2.2.1.3 KRIs also identify and monitor changes in the level of risk in the external environment (10%) 0%

The KRIs only reference model capabilities.

Quotes:

No relevant quotes found.

2.2.2 Key Control Indicators (KCI) (30%) 31%

2.2.2.1 Containment KCIs (35%) 63%
2.2.2.1.1 All KRI thresholds have corresponding qualitative containment KCI thresholds (50%) 75%

For each of the misuse KRIs, they have qualitative containment KCI thresholds related to the RAND security levels, though with a vague qualifier: “at a level generally aligned with RAND SL 2.” It is especially good that some reasoning behind each containment measure is given. However, containment KCIs need to also be defined for the Deceptive Alignment KRIs.

Quotes:

From Table 1, p. 5:

CBRN, Uplift Level 1: “Security controls and detections at a level generally aligned with RAND SL 2. The potential magnitude of harm these capabilities may enable means the exfiltration and leak of model weights reaching this CCL could be highly damaging. However, low-resourced actors are unlikely to pose a substantial exfiltration threat.”
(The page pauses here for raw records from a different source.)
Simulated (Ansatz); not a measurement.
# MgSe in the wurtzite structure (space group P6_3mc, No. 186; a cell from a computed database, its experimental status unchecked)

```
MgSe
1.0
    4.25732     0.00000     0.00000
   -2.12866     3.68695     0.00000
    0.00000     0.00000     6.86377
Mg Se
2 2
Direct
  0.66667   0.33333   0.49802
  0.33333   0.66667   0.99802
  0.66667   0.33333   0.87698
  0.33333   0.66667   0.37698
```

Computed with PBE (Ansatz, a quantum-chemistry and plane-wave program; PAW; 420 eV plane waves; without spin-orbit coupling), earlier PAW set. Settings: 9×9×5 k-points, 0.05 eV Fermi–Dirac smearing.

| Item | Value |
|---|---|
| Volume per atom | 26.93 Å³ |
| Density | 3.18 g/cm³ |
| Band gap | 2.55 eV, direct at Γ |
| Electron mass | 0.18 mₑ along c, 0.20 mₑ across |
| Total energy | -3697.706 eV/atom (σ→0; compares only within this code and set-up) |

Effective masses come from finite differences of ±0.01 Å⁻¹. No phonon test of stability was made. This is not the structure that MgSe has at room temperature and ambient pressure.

Cyber, Autonomy Level 1: “Security controls and detections at a level generally aligned with RAND SL 2. Harmful cyberattacks against organizations with limited security posture can already be carried out by individuals with limited expertise, but the automation of such attacks would significantly lower the costs of doing so. Exfiltration of model weights could enable the execution of such attacks at scale. However, cybersecurity may improve correspondingly when models reach such capability levels. The relatively ambiguous net costs of exfiltration count against security levels with higher costs to innovation.”

Cyber, Uplift level 1: “Security controls and detections at a level generally aligned with RAND SL 2. A model at this capability level could help fairly well-resourced threat actors carry out severe cyber attacks on targets like critical businesses, national government entities, and critical national infrastructure with lower resource expenditure, potentially increasing the frequency of such attacks significantly. However, as above, cyber defense may improve to diminish the impact of AI-assisted cyber attacks. Similarly, the ambiguous net costs of exfiltration count against security levels with higher costs to innovation.”

Machine Learning R&D, Uplift Level 1: “Security controls and detections at a level generally aligned with RAND SL 3. Unrestricted access to models at this level of capability could significantly increase an actor’s ability to progress to yet more powerful models and other critical capabilities. The exfiltration of such a model may therefore have a significant effect on society’s ability to adapt to and govern powerful AI systems, effects that may have long-lasting consequences. Substantially strengthened security is therefore recommended.”

Machine Learning R&D, Autonomy Level 1: “We recommend security controls and detections at a level generally aligned with RAND SL 4 for this capability threshold, but emphasize that this must be taken on by the frontier AI field as a whole.
Unrestricted access to models at this level of capability could give an actor with adequate computational resources the ability to reach capabilities much more powerful than those in the other CCLs listed in a short amount of time. This could be catastrophic if there is no effective way of defending against rapidly improving and potentially superhuman AI systems wielded by threat actors. Therefore, we recommend models at this level of capability have exceptional security even though they may have substantial innovation costs.”

2.2.2.1.2 All KRI thresholds have corresponding quantitative containment KCI thresholds (50%) 50%

For each of the misuse KRIs, they reference the RAND security levels as the relevant containment KCI, though with a vague qualifier: “at a level generally aligned with RAND SL 2”.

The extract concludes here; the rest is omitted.